Oracle’s Larry Ellison takes on Amazon Web Services at OOW2016

Image: OOW2016 website
Image: OOW2016 website

Amazon databases are 20 years behind the latest release of the Oracle Database in the Cloud, Executive Chairman and Chief Technology Officer, Larry Ellison stated Tuesday, reinforcing a war on Amazon in cloud.

Every year, Ellison takes the opportunity to pick an opponent and shares some comparisons. Speaking at the Oracle OpenWorld 2016 in San Francisco’s Moscone Center, Ellison  demonstrated that  his company’s Database-as-a-Service (DBaaS) is up to 105X faster for Analytics workloads, 35X faster for online transaction processing (OLTP), and 1000+X faster for mixed workloads than Amazon DBaaS.

Ellison also showed that the Oracle Cloud is optimized for running Oracle Database while Amazon Web Services (AWS) is not. An Oracle Database running on the Oracle Cloud is up to 24X faster than an Oracle Database running on AWS.

“Amazon was the innovator, the first mover, and I have a lot of respect for them, but now we’re aggressively moving into infrastructure,” Ellison had said in Sunday’s in his keynote speech.
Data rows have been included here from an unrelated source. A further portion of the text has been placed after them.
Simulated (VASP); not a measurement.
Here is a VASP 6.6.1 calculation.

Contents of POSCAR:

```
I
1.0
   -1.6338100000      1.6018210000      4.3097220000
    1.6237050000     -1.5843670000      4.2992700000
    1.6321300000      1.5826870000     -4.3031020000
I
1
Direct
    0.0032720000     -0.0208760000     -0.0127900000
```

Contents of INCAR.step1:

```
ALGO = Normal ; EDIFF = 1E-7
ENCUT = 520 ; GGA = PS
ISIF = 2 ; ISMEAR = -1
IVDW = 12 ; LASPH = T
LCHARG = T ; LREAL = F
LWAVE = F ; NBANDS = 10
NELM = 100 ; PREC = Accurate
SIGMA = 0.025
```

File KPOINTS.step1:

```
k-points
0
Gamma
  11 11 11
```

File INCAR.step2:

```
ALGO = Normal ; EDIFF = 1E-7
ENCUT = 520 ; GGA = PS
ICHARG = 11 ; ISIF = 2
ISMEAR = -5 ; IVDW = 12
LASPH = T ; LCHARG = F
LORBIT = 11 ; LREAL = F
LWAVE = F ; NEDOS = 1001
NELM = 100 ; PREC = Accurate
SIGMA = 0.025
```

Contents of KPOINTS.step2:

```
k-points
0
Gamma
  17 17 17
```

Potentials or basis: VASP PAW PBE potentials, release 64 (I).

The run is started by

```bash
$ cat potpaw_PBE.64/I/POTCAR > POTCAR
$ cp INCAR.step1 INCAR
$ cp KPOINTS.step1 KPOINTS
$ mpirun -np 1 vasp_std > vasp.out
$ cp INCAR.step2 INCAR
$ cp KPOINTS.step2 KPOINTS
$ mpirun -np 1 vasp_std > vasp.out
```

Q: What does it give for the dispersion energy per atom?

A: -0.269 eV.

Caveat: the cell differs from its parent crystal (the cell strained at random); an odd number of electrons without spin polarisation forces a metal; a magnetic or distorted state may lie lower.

“Our new data centers offer twice as many cores as Amazon, twice as much memory as Amazon, four times as much storage as Amazon, and more than ten times the I/O capacity of Amazon. But you have to be willing to pay less.”

Ellison does not hesitate to say that Amazon’s lead is over and the company is going to have “serious competition going forward.”

“Oracle’s new technologies will drive the Cloud databases and infrastructure of the future,” Ellison said. “Amazon are decades behind in every database area that matters, and their systems are more closed than mainframe computers.”

Tuesday, Oracle announced the availability of its Database 12c Release 2 in the Oracle Cloud with the launch of the new Exadata Express Cloud Service.

This service provides the full enterprise edition of the Oracle Database running on the database-optimized Exadata infrastructure. Starting at just $175 per month, Ellison showed this Cloud service is lower cost than similar offerings from Amazon.

The Redwood City, California, headquartered company reported $8.6 billion revenue in the three months ended in August, an increase of 2 percent year over year.  Cloud software as a service (SaaS) and platform as a service (PaaS) revenues were $798 million, up 77 percent.

In July, it agreed to buy NetSuite for approximately $9.3 billion as it competes with majors such as Salesforce and Microsoft in the cloud market.

On the other hand, Amazon Web Services clocked $2.9 billion revenue in the three months ended June, an increase from $2.5 billion in the previous quarter.

According to a Synergy Research Group report published in August, AWS tops in the cloud infrastructure services market with 30 percent plus share. Microsoft is in the second place with about 11 percent share. IBM and Google are in the third and fourth positions.

The research firm had mentioned that Alibaba and Oracle growing particularly strong. However, they are a long way behind Google, which is only a sixth the size of Amazon despite strong growth.